It's been more than two weeks since Utah mom Susan Powell disappeared and police in West Valley City acknowledge that they are under growing pressure to arrest the only "person of interest" in the case, Powell's husband Joshua.
"The pressure is to conduct the investigation of this missing person in a legal fashion where we can get a resolution that will stand up in any court in the land," West Valley City Police Capt. Tom McLachlan told "Good Morning America" today.
McLachlan's statement came days after Joshua Powell left his Utah home to travel 900 miles to Washington state to spend the holidays with family there and attend a vigil for his missing wife.
Neighbors were dumbfounded that Joshua Powell left town in the middle of the search for his wife.

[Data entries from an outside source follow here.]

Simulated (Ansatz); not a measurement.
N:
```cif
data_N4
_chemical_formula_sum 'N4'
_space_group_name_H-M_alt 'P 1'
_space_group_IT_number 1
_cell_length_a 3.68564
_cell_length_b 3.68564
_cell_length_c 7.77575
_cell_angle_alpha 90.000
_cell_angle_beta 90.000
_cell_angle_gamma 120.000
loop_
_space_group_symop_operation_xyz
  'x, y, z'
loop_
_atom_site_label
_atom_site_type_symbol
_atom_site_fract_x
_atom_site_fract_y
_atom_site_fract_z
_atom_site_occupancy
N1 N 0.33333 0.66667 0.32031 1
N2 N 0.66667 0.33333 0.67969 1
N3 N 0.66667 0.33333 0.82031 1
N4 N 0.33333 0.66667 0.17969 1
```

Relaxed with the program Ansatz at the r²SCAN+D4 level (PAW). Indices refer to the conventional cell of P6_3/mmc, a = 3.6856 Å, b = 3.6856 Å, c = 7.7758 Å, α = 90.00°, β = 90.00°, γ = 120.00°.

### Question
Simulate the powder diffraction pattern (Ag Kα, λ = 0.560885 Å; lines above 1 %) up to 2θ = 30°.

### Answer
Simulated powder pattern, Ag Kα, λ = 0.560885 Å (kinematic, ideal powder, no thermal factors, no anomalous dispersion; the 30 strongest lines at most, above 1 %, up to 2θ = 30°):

"If it were me and my husband were missing, I would not have left at all," said neighbor Sherry Clauson. "My family would have come to me."
According to legal experts, however, police have no evidence a crime has been committed and not arresting Powell could be part of a larger strategy.
"You want to gather as much information as quickly as possible," ABC News consultant and former FBI agent Brad Garrett told "Good Morning America." "By calling someone a suspect or a person of interest, you're basically telling them that's the only thing that you have at this point.
"Leave him out there as long as you can, collect as much evidence as you can," he said.
The danger of having only one person of interest, Garrett said, is tunnel vision.
"Clearly that's an issue... What you don't want to do is only focus on the husband. What you try to do is eliminate him. What can I do to take them out of the case? When you can't do that, that helps you move forward."
Susan Powell, 28, has been missing since Dec. 6 after Joshua Powell, 34, last saw her in the couple's home before he took their sons on a late-night camping trip into a freezing winter storm. Last minute overnight camping trips were not unusual for him, Powell claims.
Joshua Powell's father, Steven Powell, said his son has been "vilified" by speculation.
"The whole thing has just turned into a vilification of Josh, and it will turn into a vilification of me, my ex-wife and my other kids," Steven Powell told The Salt Lake Tribune Sunday.
The Tribune reported Monday that friends of Susan Powell said the missing woman told them last year she feared Joshua Powell would kidnap their children if the couple divorced.
Though he initially spoke to investigators, Joshua Powell has gone silent, drawing ire from investigators and suspicion from Susan's family.
He failed to show up for a scheduled interview with police Dec. 14, and the following day answered only a handful of detectives' questions, McLachlan said. Powell was later named a person of interest by police.
Chuck Cox, Susan Powell's father, initially defended Joshua Powell but has since wavered.
"I don't know until we get some solid info about what really happened that night, that morning, that day," Cox said Sunday. "Still a lot of unanswered questions."
Cox indicated to "Good Morning America" last week that he began doubting Joshua's story.